08 Sep
2017

The Kearsney College Choir has done it again – winning gold at the 10th Orientale Concentus International Choral Festival in Singapore to become the second most acclaimed choir in the world!

Story Hayley Dennyson, Pictures Tracey Van Den Aardweg and Hayley Dennyson

This June, 56 boys and five adults from Kearsney College headed to Singapore to compete against the best choirs in the world. Under the direction of Marshell Lombard, the choir competed in two categories, winning gold for both. They won the Folklore category, achieving a score of 92.2, with no other choir having earned a Grade 1 Gold in any category at this year’s competition. The choir came second in the Equal voices: Youth category with a score of 81.3, earning their second gold.

“We’re extremely proud of the choir’s achievements in Singapore,” said Kearsney headmaster Elwyn van den Aardweg. “The boys’ colourful exuberance, energy and vigour, matched with top-notch musical performances, highlights all that can be achieved if differences are put aside and a common goal is sought.

“The pride in African culture, the passion with which it is presented, and the obvious teamwork are inspiring. Their unity and harmony show in and out of performance,” he continued.

Prior to travelling to Singapore, the choir had achieved 13 gold and six silver medals at the World Choir Games between 2000 and 2014; the Prize of the City of Vienna at the 33rd International Youth and Music Festival; and was invited to represent Africa at the Rhythms of One World Music Festival at the UN European Headquarters in Geneva. They had also performed on Good Morning America.

There are so many positives to take from this incredible group, especially considering that they come from a traditional boys’ school, where you might expect sportsmen to take all the glory. “The choir is the jewel in our crown and the academic, cultural and sporting schedules are planned to ensure that boys are able to take part in all three,” says marketing director Robert Carpenter. “This balance is driven from the top, with commitment from the board and headmaster to give the arts status within the school.”

As a result, many boys do perform at a high level in a number of spheres, having to manage their time carefully. “Choir is a refreshing break from work and we are happy to make the time to practise,” says Emil Loubser. “It’s 100% worth it. It’s the best feeling, performing at that level, whether it’s supper theatre or on the world stage.”

The choir is tailored to suit the boys’ spirit, with a range of vibrant and appealing songs, directed by Marshell Lombard. “We had the X-factor of being the only African choir taking part in the competition, but we also combine movement and song – a rarity among serious choirs,” explains Wandile Linda, head of school and head of choir 2017. “We bring emotion, fire and soul, but are also technically sound.”

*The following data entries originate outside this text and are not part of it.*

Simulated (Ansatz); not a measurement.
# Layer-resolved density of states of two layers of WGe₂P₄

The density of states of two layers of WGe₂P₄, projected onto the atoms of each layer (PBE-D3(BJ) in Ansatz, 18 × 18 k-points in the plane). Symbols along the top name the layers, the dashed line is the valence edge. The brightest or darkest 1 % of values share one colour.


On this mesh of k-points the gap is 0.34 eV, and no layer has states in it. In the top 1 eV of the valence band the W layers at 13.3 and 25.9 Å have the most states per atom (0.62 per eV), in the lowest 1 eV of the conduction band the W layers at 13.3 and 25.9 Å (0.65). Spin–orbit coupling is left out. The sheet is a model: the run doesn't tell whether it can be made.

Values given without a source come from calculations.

Wandile has been in the choir since Grade 8 and is magnetic on stage. “Being part of the choir is a powerful experience. It breaks down any hierarchy between junior and senior boys, and those relationships reflect on stage. It is incredible being part of something so positive,” he says.

The trip wasn’t without drama, however, and a small group of boys were trapped in a lift, just before the grand finale. “We had to come up with a Plan B – quickly – and managed to reschedule our performance,” explains Ntinga Tshabalala. “It went from the worst thing to the best thing when the guys arrived just before we were due to go on stage. It gave us all such a boost, it definitely added to our energy on stage.”

After the choir’s Grand Prix performance in Singapore, one of the judges described it as a “spiritual experience”. Having seen them perform live, it’s easy to see why.

The choir have completed their final public performances for 2017, but be sure to look out for events taking place in 2018. They will be preparing for the World Choir Games, to be held in Pretoria in July, and are sure to give it everything they have!